The district court's reasoning as to the speculative nature of the orange safety fence is even more questionable given that the MOT expressly contemplates such a fence in General Note 11. Neither the conclusions Aronberg reached nor the known facts fall outside the boundary of reliability. At any rate, "vigorous cross examination" and the "presentation of contrary evidence" are the appropriate means of "attacking shaky but admissible evidence." Daubert, 509 U.S. at 596, 113 S.Ct. 2786 ; see also Grp. Health Plan, Inc. v. Philip Morris USA, Inc., 344 F.3d 753, 760 (8th Cir. 2003) (stating that "[a] certain amount of speculation is necessary, [and] an even greater amount is permissible (and goes to the weight of the testimony)," even if "too much is fatal to admission").
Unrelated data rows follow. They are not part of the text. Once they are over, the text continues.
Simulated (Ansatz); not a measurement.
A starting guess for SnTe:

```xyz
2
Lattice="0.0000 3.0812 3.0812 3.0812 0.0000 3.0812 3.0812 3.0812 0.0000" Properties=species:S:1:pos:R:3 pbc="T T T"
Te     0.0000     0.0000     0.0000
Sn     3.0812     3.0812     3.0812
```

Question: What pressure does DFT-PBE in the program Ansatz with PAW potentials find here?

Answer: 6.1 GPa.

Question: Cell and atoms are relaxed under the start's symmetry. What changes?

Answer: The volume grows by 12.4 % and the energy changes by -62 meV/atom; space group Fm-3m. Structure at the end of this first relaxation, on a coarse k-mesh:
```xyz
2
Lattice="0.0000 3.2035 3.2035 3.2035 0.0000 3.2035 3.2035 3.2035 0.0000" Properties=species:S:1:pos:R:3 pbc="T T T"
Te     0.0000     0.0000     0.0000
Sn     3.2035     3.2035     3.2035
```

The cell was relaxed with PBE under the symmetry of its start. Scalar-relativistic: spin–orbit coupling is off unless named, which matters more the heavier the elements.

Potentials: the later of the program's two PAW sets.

Midblock Barrier Opinion. According to the district court, there is "no evidence on the record that supports the conclusion that the placement of the barrier had any bearing" on Lawes' accident. The district court, therefore, ruled that the location of the barrier, and Aronberg's related conclusions about CSA's liability, "lack any support, do[ ] not fit the facts of the case, and [are] irrelevant to the tort in question." To reach this conclusion, the district court either overlooked or deemed not credible: (1) MUTCD guidance about pedestrian behavior and the importance of implementing traffic control devices to prevent pedestrians from taking a shortcut through the highway; (2) testimony from sailors explaining that their habitual route to and from the waterfront involved crossing at midblock (both ways); (3) testimony from sailors about their desire to cross the roadways before the intersection at the end of the northern sidewalk, where the "hot corner" existed; (4) testimony from CSA's MOT designer that (but for the phantom bus stop) she believed closing the sidewalk at the crosswalk was the safer design; and (5) Aronberg's training and expertise in traffic engineering. Regardless of how the district court got there, the result is the same. The district court erred in applying the standard for admissibility for expert testimony to the relevant factors in this case. Where, as here, the expert's methodology, his conclusions, and the facts of the case have a "valid scientific connection to the pertinent inquiry," they should be submitted to the jury to aid in its deliberation. See Daubert on remand, 43 F.3d at 1320.
Aronberg's Contradictions on the Stand. Finally, the district court concluded that Aronberg's self-contradictions over the course of his rigorous twelve-day Daubert hearing also rendered him unreliable to serve as an expert witness at trial. Namely, the district court found that Aronberg testified inconsistently about the impact of the southernmost eastbound lane on Lawes' accident (focusing on Aronberg's testimony that the implementation was Q.B.'s fault even if the MOT was sloppy), and that Aronberg could not remember when he had mentioned Specification 638 during his deposition two years prior. The district court also found that Aronberg's memory was shaky as to his reliance on the police accident report and review of contract documents, and as to whether the lighting opinion was in his original report (which he did not have in front of him for this line of questioning). Moreover, to the district court's chagrin, after relentless cross-examination over the course of several days about the phantom bus stop, there were purportedly differences in Aronberg's explanation. All of the district court's hang ups about Aronberg's preciseness, consistency, and credibility go toward (you guessed it) the weight and not the admissibility of his testimony. See Milward, 639 F.3d at 22 ("Lack of certainty is not, for a qualified expert, the same thing as guesswork.") (quoting Primiano v. Cook, 598 F.3d 558, 565 (9th Cir. 2010) ); Int'l Adhesive Coating, 851 F.2d at 545 ("When the factual underpinning of an expert's opinion is weak, it is a matter affecting the weight and credibility of the testimony — a question to be resolved by the jury.").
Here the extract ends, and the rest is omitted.